The McHenry County Sheriff’s Office is partnering with local governments to create a police social work program for police departments countywide.
The groundbreaking program, developed in cooperation with the Sheriff’s Office, the McHenry County Board, and the McHenry County Mental Health Board, will support police officers with full-time police social workers to help bridge the gap between law enforcement and the county’s network of social service providers.
The Sheriff’s Office created a police social work program in 2017 in an effort to alleviate law enforcement’s responses to mental health-related calls for service. The Police Social Work Program developed into a successful collaboration between law enforcement and direct service providers. Sheriff Bill Prim said he looks forward to this new cooperative program benefiting the entire county.
The program will consist of several police social workers who will support participating police departments during mental health-related calls. Social workers will connect residents to resources, such as direct social service providers, and conduct follow-ups with cases and clients. Additionally, an on-call police social worker will be available to assist officers, 24 hours a day, for phone consultation or direct response when major mental health crises arise.

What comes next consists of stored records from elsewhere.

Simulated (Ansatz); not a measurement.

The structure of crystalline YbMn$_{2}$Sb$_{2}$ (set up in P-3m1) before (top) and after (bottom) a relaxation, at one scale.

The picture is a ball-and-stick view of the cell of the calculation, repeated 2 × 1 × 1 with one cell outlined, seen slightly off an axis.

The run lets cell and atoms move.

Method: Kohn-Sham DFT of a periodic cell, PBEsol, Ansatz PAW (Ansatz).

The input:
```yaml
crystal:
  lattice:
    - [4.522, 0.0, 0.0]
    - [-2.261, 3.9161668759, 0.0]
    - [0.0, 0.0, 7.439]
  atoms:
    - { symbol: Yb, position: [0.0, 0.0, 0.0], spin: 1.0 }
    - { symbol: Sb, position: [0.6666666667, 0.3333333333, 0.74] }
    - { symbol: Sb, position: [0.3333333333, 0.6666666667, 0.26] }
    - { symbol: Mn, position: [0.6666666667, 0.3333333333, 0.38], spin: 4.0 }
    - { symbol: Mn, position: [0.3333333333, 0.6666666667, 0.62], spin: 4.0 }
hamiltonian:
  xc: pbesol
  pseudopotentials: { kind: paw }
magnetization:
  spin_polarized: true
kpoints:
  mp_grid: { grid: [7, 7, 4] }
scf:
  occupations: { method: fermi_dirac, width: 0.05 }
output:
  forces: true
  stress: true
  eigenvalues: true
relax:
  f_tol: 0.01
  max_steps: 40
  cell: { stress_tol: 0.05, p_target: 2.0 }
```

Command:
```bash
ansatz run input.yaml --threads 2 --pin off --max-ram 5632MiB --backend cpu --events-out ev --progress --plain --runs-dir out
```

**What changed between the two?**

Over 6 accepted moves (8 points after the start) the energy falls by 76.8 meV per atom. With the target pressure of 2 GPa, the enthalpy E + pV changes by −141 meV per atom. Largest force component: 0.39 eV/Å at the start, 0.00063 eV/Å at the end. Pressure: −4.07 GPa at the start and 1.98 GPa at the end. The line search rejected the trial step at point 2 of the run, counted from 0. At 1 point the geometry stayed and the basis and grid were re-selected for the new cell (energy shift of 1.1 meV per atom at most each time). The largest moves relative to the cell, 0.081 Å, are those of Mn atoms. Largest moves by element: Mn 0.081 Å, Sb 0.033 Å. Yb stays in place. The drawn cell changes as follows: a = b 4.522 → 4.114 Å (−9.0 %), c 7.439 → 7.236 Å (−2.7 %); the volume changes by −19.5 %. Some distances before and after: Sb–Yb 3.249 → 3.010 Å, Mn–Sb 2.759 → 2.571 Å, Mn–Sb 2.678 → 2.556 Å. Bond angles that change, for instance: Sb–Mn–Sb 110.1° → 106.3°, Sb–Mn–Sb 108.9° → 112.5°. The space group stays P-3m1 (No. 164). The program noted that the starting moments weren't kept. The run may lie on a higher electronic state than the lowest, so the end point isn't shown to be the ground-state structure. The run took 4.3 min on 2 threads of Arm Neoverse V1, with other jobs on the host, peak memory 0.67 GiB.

A temporary incubator space will be used within The Community Foundation for McHenry County Philanthropy Center. This space will be used for program development, training, and administrative office space.
All McHenry County police departments are offered the opportunity to participate in the program. Funding will come from participating police departments, the County Board and the Mental Health Board.
“We’re seeing a lot of interest among local police agencies to be able to help facilitate positive outcomes when it comes to mental health-related police calls,” County Board Chairman Mike Buehler, R-Crystal Lake, said. “This program will not only connect people needing mental health assistance with McHenry County’s deep network of social service agencies, but also will strengthen the bonds between the public and the men and women of law enforcement.”